Afghan security officials carry a body of a suspected militant, in Mazar-e Sharif on January 5.
Afghan security officials carry a body of a suspected militant, in Mazar-e Sharif on January 5.

A day after Pakistan hosted a major diplomatic meeting to discuss Afghan peace, a provincial police chief in northern Afghanistan has accused Islamabad's powerful military of conducting a recent attack on an Indian diplomatic mission in the region.

Syed Kamal Sadat, police chief in the northern Balkh Province, told journalists on January 12 that they've obtained evidence showing members of Pakistan's military carried out the attack, which began late on January 3 and ended on January 4 in Balkh's capital, Mazar-e Sharif.

Afghan forces battled four militants for more than 25 hours after they unsuccessfully tried to break into the Indian diplomatic mission.

"During investigations we learnt that the attackers were Pakistani soldiers trained by the Pakistani army. They were expert fighters," Sadat claimed. "Ninety-nine percent of the evidence we have collected proves this."

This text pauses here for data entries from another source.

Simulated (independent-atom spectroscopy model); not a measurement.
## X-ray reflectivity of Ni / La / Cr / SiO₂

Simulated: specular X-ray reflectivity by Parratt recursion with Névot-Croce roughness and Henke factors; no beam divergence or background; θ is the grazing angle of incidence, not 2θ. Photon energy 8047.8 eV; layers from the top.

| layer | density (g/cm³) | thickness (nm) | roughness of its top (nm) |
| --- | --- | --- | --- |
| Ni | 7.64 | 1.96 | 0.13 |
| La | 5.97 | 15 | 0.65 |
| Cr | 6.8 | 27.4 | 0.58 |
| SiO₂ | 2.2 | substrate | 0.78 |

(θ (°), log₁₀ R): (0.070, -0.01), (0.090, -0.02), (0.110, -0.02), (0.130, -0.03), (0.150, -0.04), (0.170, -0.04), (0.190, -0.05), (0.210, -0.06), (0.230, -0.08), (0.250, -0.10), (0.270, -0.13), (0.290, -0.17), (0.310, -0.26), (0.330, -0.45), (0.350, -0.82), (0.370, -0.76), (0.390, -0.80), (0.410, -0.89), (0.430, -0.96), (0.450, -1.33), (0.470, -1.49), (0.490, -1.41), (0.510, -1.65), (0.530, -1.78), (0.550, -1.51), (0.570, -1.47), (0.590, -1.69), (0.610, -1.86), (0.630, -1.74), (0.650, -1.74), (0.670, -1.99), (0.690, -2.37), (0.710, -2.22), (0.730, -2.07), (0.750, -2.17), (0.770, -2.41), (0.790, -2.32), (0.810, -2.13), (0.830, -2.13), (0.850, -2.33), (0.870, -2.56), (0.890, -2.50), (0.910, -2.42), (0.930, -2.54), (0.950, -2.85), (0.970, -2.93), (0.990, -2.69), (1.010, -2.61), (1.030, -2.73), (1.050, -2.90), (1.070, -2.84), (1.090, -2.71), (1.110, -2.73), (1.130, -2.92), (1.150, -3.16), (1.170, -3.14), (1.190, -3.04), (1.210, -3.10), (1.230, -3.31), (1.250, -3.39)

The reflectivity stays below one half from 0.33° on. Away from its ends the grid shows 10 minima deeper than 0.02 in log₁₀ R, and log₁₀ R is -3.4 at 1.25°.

Sadat did not however share any details of the evidence. The Indian government has not blamed anyone for the attack so far.

A Radio Free Afghanistan correspondent saw Urdu-language graffiti, apparently written in the blood of one of the attackers, on the walls of the building next to the Indian consulate where they were holed up during the long firefight with Afghan security forces.

"We have avenged Afzal Guru," read one. "One thousand suicide bombers will replace one martyr."

Guru, a resident of the disputed Himalayan region of Kashmir, was hanged in an Indian prison for his role in December 2001 militant attack on the Indian parliament.

Since 2001, Afghan officials have frequently blamed Pakistan's spy service, the Inter-Services-Intelligence, for sheltering and covertly supporting Afghan insurgents, and even guiding their attacks inside Afghanistan.

Afghan and Western officials particularly blame the Taliban's powerful military wing, the Haqqani network, for attacking Indian diplomatic missions in Afghan cities. In 2011, top U.S. military commander Admiral Mike Mullen said that "the Haqqani network acts as a veritable arm of Pakistan’s Inter-Services Intelligence agency."

But senior Afghan officials have rarely accused the Pakistani military of sending its members to participate in attacks inside Afghanistan.

Sadat's claims came a day after diplomats from Afghanistan, China, United States and Pakistan discussed a road map for ending Afghanistan's war.

Deputy Foreign Minister Hekmat Khalil Karzai, who represented Afghanistan in the talks, said his government will "use all means" against those insurgents who do not participate in peace talks expected to begin later this month.

In a veiled reference to Pakistan, Karzai said the country's conflict was "not a war between Afghans" and pointed to the involvement of "foreign elements."

Kabul has long accused Islamabad of sponsoring the Taliban along its western border with Afghanistan. But many Afghan and western officials see Pakistan as capable of restoring peace to Afghanistan by pushing the Taliban to negotiate with the Afghan government, while launching a military offensive against those who opt to stay away from negotiations.